Two Years in Russia and Ukraine

I’m Benjamin, the new Russian editor of this year’s Linguist.  This will be my second year at UoB studying Russian, French and Japanese with potentially two extra hours of Arabic a week – not everyone’s first pick for a degree but I honestly couldn’t imagine anything better than getting to study languages full-time. 

The fact that I get so excited about learning languages is pretty funny since I hated them in secondary school and ditched Spanish at the first chance I got.  The joke’s on me now since my girlfriend is Colombian/Chilean and half her family speak it…  Though this is a very compelling reason to pick up a language, the thing that really sparked my love for languages was when I got to live in Russia and Ukraine for two years as a volunteer for my church. 

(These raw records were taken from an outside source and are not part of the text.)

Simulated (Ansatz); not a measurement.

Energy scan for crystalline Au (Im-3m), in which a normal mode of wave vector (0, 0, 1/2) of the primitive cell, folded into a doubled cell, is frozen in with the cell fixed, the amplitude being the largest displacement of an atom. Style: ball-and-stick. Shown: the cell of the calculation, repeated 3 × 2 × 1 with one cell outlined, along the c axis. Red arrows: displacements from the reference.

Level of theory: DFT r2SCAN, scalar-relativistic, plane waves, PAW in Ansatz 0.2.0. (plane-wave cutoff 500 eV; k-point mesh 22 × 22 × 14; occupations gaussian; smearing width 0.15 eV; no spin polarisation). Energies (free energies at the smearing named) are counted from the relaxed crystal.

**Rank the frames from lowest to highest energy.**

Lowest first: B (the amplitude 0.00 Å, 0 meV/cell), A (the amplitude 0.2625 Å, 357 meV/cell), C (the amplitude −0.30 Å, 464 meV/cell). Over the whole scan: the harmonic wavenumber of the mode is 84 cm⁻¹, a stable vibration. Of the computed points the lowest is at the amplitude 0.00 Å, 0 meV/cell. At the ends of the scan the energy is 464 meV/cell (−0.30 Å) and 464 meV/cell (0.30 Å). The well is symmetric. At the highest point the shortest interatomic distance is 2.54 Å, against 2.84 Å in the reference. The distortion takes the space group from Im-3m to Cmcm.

As a volunteer for The Church of Jesus Christ of Latter-day Saints, your job is to teach people about God and find ways to help and serve anyone you can.  This is pretty tricky if you can’t speak with anybody so a big part of our time was dedicated to studying and speaking the language as much as possible.  Since we were surrounded by native speakers this sounds as though it should have been easy, and for three weeks after I arrived in Vladivostok in far East Asia, it was – until lockdown started.  Even though a lot of my time there was spent sitting in an apartment, that didn’t stop me from having the true Russian experience: visiting babushki in their flats to eat borscht; almost getting shot and living through a -40-degree winter in Siberia where the icicles are almost twice your height and your eyelashes freeze after being outside for 15 minutes. 

That winter, a unique attraction appeared in the city centre of Novosibirsk near the river: a theme park made entirely out of ice.  Impressive sculptures littered the grounds, and the whole area was covered with huge slides carved out of solid ice that whizzed you away after you sat down at the top on a tiny piece of plastic.  Круто. 

In Ukraine, life was no less eventful, with things like fending off packs of wild dogs on the way to the shop and patriotic holidays with street parades being a regular occurrence.  Something I learned during my time there was that the way to people’s hearts, no matter their nationality, is to learn their language and the things they love.  I learned to love both – from the colourful swearing dialect of ‘mat’ to the ornamented Orthodox churches and shawarma stands on every street corner.  Watching the folk tales and old kid’s cartoons helped me understand and appreciate what has made people who speak Russian who they are today, just as much as anything on CBBC I’ve watched or teenage novels I’ve read has become a part of me.

Reading in Russian has given me a new appreciation for the language, and being already 3 books deep into Harry Potter it’s as if I’m reading it again for the first time. The way that meaning can be expressed through the language is beautiful and it’s no wonder that writers like Dostoyevsky have achieved international acclaim with the way they convey emotion and feeling through the nuances the Russian tongue has to offer.

I’m grateful for my service and time in both of these beautiful countries, I love them and their wonderful people.  I hope to show you that in every article we publish about them this year!